Spencer King’s Time Now tracks the grief-driven descent of Jenny (Eleanor Lambert, the daughter of Diane Lane & Christopher Lambert), a young mother forced to reopen old family wounds after a tragedy brings her home. Eleanor’s family is Detroit-born and -bred, but she left them all behind when, wanting nothing to do with them, she and her husband moved north. Unfortunately, Eleanor’s husband cheats, and she’s miserable, secluded and alone. It’s a lousy life she leads, lousier when she gets the call that Victor (Sebastian Beacon), her twin brother, died in a car accident.
Back in the city, Jenny reconnects with her family to mixed results. Her mother, Joan (Claudia Black), resents her. Her father, Geoff (Peter Knox), is less harsh. Her aunt Helen (Jeannine Thompson) does her best to help Jenny and watch her son, Andrew, while Jenny tries to piece herself together. She finds herself connecting with Victor’s friends and coming to learn he had a thriving life in the local arts scene under the pseudonym Gonzo. Victor’s friend Kash (Xxavier Polk) and a girl named Tanja (Paige Kendrick) help Jenny more deeply understand her brother’s world. Soon, though, she starts to suspect the car accident might not have been the whole story behind her brother’s untimely demise.

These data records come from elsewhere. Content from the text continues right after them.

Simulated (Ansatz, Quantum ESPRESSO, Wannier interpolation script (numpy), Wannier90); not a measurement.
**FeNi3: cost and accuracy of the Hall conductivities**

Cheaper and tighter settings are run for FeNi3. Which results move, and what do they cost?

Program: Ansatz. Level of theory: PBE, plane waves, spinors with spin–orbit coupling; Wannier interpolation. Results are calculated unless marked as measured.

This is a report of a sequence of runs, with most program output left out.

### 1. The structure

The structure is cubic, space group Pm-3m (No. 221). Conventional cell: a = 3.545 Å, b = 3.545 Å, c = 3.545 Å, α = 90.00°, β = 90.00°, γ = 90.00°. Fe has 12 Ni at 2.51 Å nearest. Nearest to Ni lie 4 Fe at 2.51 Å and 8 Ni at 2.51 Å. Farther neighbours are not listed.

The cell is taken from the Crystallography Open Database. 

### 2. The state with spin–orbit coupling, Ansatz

Time Now is billed as a thriller. There’s a gun introduced at the start that does eventually go off, a murder-mystery and some psychedelia to make the audience questions Jenny’s mental state. However, there’s not much that’s thrilling for most of the running time. It’s a dirge of sorts, a bleak and unsparing look a woman at the end of her ability to handle everything life is throwing at her. She wants to find a purpose in Victor’s death partly because she doesn’t want to believe he’s gone, but mostly because she feels she failed him. Where the story goes is, admittedly, shocking and fresh. But to call it thrilling? I don’t know if that’s the right word. “Compelling” would be more accurate for its high points.
That said, there’s a lot of Time Now that doesn’t quite sing — well-meaning monologues in the front seats of cars, church sermons, sudden lapses into spoken poetry performances. There’s a lot going on and it doesn’t all gel from moment to moment. Despite the best efforts of the cast, it’s a fairly thin story without much in the way of B-plot to accompany Jenny’s downward spiral. It’s her show — and Lambert does a good job in the role — but by the end, my emotional state was closer to exhaustion than anything else.
On balance, the willingness in King’s script to take Time Now in an unconventional direction in its final moments makes the more frustrating moments of the film worthwhile. It’s certainly well-cast, mostly well-shot and, in its best moments, not what you expect.